Inbox Zero

I briefly got to inbox zero over the labor day holiday and have been managing to keep things more or less under control since. There are two services that I've started using that have made a big difference for me recently.

Unsubscribe.com – from the man who brought us phonetag (one of my all time favorite services) comes unsubscribe.com. This is as low tech as you can get. The service unsubscribes you from mailing lists, automatically if they can, manually if they have to. You get five unsubscribes per month for free and for $19 you can upgrade to unlimited unsubscribes (not per month, forever). I didn't even bother with the free offer. I paid $19 the minute I saw this service and to date I have unsubscribed to roughly 125 mailing lists with the click of a button.

You download their extension for outlook and gmail and just hit the unsubscribe button. That's it. One click unscubscribe. Extensions for Yahoo, Hotmail, and AOL are coming soon. Check it out. For someone like me who maintains many active email addresses, some of which have been active on the Internet for almost 20 years, this is an unbelievable service. And the thing I like most about it is that it doesn't filter the email away or send it to spam. It stops the mail from being sent. It works the way email is supposed to work.

 

Priority Inbox – from Google comes a new feature in Gmail, one that I have been blogging about and asking for for many years. Most of you probably saw this come out a few weeks ago so this is not news to you. However, Priority Inbox has made a big difference for me. It was pretty bad right out of the box, but I decided to stay quiet for a few weeks and see what happened. I have trained Priority Inbox by clicking the yellow + sign or the blank minus sign on hundreds of mail messages. I have a lot more training to do, but after a couple weeks, it works pretty well for me.
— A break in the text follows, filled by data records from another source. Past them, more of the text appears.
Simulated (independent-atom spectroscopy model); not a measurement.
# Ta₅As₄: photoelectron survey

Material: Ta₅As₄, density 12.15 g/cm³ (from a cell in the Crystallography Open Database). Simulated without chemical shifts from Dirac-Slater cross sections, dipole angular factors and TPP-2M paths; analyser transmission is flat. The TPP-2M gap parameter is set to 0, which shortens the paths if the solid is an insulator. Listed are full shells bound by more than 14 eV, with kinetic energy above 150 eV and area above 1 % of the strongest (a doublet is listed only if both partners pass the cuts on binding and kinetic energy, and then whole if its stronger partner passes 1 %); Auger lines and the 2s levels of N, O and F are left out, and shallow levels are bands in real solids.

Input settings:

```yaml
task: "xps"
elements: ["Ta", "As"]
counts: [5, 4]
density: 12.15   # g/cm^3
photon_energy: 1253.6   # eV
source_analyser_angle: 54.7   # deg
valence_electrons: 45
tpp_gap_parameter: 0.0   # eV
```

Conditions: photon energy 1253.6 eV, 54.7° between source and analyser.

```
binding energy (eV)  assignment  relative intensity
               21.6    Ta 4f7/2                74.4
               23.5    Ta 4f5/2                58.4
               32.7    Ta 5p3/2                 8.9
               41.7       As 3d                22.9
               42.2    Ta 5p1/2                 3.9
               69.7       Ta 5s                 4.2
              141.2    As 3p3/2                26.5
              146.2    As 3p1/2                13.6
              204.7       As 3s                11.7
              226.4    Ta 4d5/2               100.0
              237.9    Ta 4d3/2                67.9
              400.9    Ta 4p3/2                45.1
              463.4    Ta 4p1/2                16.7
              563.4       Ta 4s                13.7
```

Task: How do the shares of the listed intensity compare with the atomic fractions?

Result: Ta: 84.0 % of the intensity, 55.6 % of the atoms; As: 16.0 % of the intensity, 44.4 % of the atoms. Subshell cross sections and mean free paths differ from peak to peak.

One of the terrible things about getting hundreds of emails per day in one inbox is the fear that you'll miss something important. And I do, all the time. Priority Inbox tries to solve that problem by creating a set of emails that I must get through every day. The rest can wait until the weekend when I generally try to clean out my inbox (and fail most of the time).

The other thing I like about Priority Inbox is the section for starred emails. This simple UI decision forced me to start starring important emails, something many of you have been suggesting to me in various "email hell" posts over the years. It is neat when a feature can change behavior towards best practices. Priority Inbox did that for me.

 

So these two new services have made my email life a lot better. One from a scrappy entrepreneur who has always focused on solving the problem instead of building technology for technology's sake. And one from one of the biggest tech companies in the world who always chooses technology over people to solve tricky problems. But interestingly, it took a person (me) to get Priority Inbox's technology working right.

If you are using Gmail, I highly recommend using both of these tools. They've made a big impact on my email experience in a short period of time. And I think they can do the same for you.